A comparison is then made between the actual liquid rate and the target liquid rate, between the current pump motor frequency and an incremented pump motor frequency limit, and between the current pump efficiency and a target pump efficiency to determine if: the actual liquid rate is less than the target liquid rate, the current pump motor frequency is less than or equal to the incremented pump motor frequency limit, and the current pump efficiency is less than or equal to the target pump efficiency (310).


In one or more embodiments the incremented pump motor frequency limit may be in a range between the pump motor frequency low (e.g., 30 Hz) up to 100 Hz. For example, the incremented pump motor frequency limit may be predetermined and may be 70 Hz (Hertz).


If any of the following are true: the actual liquid rate is greater than or equal to the target liquid rate; the current pump motor frequency is greater than the incremented pump motor frequency limit; the current pump efficiency is greater than the target pump efficiency (310: no), then the computer processor proceeds to step 314 and compares the actual liquid rate with the target liquid rate and the current frequency with the incremented pump motor frequency limit. If the actual liquid rate is less than the target liquid rate and the current frequency is less than or equal to the incremented pump motor frequency limit (314: yes), then the computer processor increments the pump motor frequency by a desired frequency value corresponding to a frequency increment (312) to define an incremented pump motor frequency.

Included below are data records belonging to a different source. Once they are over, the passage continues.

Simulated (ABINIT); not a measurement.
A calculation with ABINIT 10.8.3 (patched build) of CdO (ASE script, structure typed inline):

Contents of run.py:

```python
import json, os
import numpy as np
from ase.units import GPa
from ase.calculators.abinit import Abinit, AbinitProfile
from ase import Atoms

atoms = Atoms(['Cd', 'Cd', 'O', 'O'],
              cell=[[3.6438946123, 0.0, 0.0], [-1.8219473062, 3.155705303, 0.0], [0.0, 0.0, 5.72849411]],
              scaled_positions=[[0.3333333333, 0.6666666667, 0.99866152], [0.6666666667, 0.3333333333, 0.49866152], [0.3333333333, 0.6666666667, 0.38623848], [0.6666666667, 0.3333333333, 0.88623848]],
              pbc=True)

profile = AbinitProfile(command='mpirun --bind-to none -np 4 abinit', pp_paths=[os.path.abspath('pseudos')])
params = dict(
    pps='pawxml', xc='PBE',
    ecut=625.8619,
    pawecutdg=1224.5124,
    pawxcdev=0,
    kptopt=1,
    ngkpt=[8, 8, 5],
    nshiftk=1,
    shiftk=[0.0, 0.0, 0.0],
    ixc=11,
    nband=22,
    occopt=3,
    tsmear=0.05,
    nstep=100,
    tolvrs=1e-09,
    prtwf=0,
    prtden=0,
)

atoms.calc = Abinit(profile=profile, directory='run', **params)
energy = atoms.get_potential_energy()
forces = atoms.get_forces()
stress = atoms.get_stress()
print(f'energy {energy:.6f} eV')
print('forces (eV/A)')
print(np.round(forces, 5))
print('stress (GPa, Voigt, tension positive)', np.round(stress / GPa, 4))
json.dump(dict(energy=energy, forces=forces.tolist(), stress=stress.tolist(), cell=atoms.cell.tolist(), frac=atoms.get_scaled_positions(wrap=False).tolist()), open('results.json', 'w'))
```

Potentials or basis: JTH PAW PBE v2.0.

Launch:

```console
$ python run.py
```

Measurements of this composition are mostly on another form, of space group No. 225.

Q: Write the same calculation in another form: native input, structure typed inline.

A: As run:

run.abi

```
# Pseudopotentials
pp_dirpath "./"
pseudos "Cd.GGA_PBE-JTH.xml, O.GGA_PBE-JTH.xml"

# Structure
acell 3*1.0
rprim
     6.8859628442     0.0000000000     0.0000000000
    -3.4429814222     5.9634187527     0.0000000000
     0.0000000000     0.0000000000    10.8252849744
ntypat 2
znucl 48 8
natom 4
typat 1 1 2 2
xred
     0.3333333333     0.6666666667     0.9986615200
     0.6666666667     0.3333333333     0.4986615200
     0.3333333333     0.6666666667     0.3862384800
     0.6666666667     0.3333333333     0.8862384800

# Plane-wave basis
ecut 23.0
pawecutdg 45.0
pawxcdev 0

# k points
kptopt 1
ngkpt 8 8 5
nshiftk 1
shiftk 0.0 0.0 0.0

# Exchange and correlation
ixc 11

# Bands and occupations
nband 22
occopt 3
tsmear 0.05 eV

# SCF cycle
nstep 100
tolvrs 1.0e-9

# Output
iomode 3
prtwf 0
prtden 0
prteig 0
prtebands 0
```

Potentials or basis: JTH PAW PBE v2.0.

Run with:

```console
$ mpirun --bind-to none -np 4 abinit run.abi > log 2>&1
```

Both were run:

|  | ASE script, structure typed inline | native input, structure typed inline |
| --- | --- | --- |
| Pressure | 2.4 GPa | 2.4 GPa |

In one or more embodiments the frequency increment may be in a range between −30 Hz to 70 Hz. For example, the frequency increment may be predetermined and may be equal to ±1 Hz (Hertz). In other words, where adjustment of the pump frequency by the pump frequency increment is intended to increase liquid rate from the pump, then a pump frequency increment may be positive (e.g., 1 Hz). In contrast, where adjustment of the pump frequency by the pump frequency increment is intended to decrease liquid rate from the pump then a pump frequency increment may be negative (e.g., −1 Hz.)


The incremented pump motor frequency may then be input into the hybrid well model calculation and the hybrid well model calculation repeated (308) to determine the current pump efficiency, current pump frequency, and current pump power consumption using the incremented pump motor frequency.


Returning then to step 310, when all of the following are true: the actual liquid rate is less than the target liquid rate; the current pump motor frequency is less than or equal to the incremented pump motor frequency limit; and the current pump efficiency is less than or equal to the target pump efficiency (310: yes) then the computer processor increments the surface pressure by a FWHP increment (316) to define an incremented FWHP.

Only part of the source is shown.